Job Description - Senior Azure DevOps / Cloud Engineer
Role: Senior Azure DevOps / Cloud Engineer
Location: Mumbai - onsite
Experience: 7-10 years overall, with 5+ years hands-on in Azure DevOps and cloud infrastructure
Role summary
We are hiring a senior Azure DevOps / Cloud engineer to embed with a large retail enterprise’s technology operations team. The role is hands-on and client-facing: you will own CI/CD and infrastructure automation, design secure and cost-efficient cloud architecture, drive incident response, and support InfoSec and audit requirements. You should be able to design under pressure, justify your decisions to senior stakeholders, and communicate clearly and concisely. This is a senior, design-and-own role. You will be expected to make architecture trade offs, set security posture, manage cost, and explain your reasoning to technical leadership.
Must-have skills and experience
• Azure (primary cloud): - 5+ years building and operating workloads on Microsoft Azure. Azure is the primary estate, so deep fluency in Azure services and terminology is essential (AKS, Azure VMs, Blob Storage, ACR, Azure DevOps Pipelines, Azure Application Gateway, Key Vault, Defender for Cloud).

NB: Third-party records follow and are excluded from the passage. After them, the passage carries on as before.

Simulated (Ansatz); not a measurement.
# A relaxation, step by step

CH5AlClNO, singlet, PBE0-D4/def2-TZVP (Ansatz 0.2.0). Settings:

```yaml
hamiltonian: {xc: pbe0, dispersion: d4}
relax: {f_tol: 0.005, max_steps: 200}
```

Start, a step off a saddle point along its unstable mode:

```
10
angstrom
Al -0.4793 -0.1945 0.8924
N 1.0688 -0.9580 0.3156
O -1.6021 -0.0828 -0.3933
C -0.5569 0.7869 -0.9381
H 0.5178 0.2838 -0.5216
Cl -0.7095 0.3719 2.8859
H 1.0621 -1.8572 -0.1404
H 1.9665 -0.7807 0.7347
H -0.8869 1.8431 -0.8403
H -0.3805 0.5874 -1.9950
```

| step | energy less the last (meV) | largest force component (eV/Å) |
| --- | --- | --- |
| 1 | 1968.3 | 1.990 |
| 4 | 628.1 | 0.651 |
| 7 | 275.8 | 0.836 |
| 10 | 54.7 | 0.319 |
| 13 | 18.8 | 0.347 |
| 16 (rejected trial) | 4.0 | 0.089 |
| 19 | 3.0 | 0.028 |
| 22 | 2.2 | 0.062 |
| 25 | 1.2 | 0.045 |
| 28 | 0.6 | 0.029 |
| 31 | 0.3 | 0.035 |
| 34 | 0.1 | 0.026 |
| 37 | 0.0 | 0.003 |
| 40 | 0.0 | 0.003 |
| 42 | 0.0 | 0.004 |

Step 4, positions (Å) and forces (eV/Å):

• CI/CD and automation: - Designing and operating multi-stage CI/CD pipelines (Azure DevOps Pipelines / GitLab CI) - build, containerize, deploy across dev / staging / production. - GitOps with ArgoCD for continuous delivery and configuration synchronisation.
• Kubernetes (AKS): - Production AKS operation and architecture: cluster design, node pools, node selectors / taints / tolerations, resource requests and limits, HPA / cluster autoscaler / Karpenter, policy engines (Kyverno / OPA). - GPU workload scheduling: pinning GPU pods to GPU node pools, GPU resource quotas, isolating GPU vs non-GPU workloads for cost control. - Helm charts, OCI artifact management.
• Infrastructure as Code: - Terraform - reusable modules and templates with security and encryption baked in by default (encryption at rest, private networking, RBAC, IP whitelisting).
• Incident management and troubleshooting: - P1 incident handling end to end: detection, triage, RTO targets, runbooks, stakeholder communication and escalation. - Distinguishing infrastructure issues from application issues using metrics and logs. - Systematic triage for app-down and performance degradation: DNS, load balancer, TLS/SSL, security groups, service logs, API latency, caching, database response, CDN.
• Cloud cost optimisation (FinOps): - Proven cost reduction with measurable outcomes. Right-sizing, GPU/VM SKU selection, log-volume control, storage tiering and compression, data-transfer optimisation. - Budget alerts, monthly cost reviews, forecasting, and cost allocation / chargeback to resource owners.
• Security and compliance: - Defender for Cloud, perimeter and host security (firewall, EDR), VPN / private networking, network security groups, secrets management (Azure Key Vault / external secrets), RBAC, TLS/SSL lifecycle. - Hands-on with compliance and audit: PCI DSS, SOC 2, ISO 27001. Ability to design proactively to audit requirements rather than reacting to findings, and to align security posture with InfoSec teams with sound justification.
• Architecture and design: - Able to design a greenfield deployment end to end (network, security, deployment architecture) for a new application - including AI/ML workloads needing GPU instances - and walk senior stakeholders through the trade-offs.
• Observability: - Prometheus, Grafana, sidecar-based monitoring, centralized logging, alerting.
Soft skills (essential for this role)
- Clear, concise, structured communication.
- Genuine depth of understanding across the tools and services listed - able to explain decisions in detail.
- Intellectual honesty about what you have and have not done.
- Composure when discussing complex architecture and security with senior technical and InfoSec stakeholders.
- Client-facing maturity suitable for embedding in a large enterprise’s operations team.
Good to have
- Data pipeline experience (Blob -> Snowflake or similar).
- Retail / BFSI / regulated-domain exposure.
- Team leadership or mentoring of junior DevOps engineers.
- Scripting (Python / Bash) for automation and drift detection.
About the Company:
Pace Wisdom Solutions is a deep-tech Product engineering and consulting firm. We have offices in San Francisco, Bengaluru, and Singapore. We specialize in designing and developing bespoke software solutions that cater to solving niche business problems.
We engage with our clients at various stages:
- Right from the idea stage to scope out business requirements.
- Design & architect the right solution and define tangible milestones.
- Setup dedicated and on-demand tech teams for agile delivery.
- Take accountability for successful deployments to ensure efficient go-to-market Implementations.
Pace Wisdom has been working with Fortune 500 Enterprises and growth-stage startups/SMEs since 2012. We also work as an extended Tech team and at times we have played the role of a Virtual CTO too. We believe in building lasting relationships and providing value-add every time and going beyond business.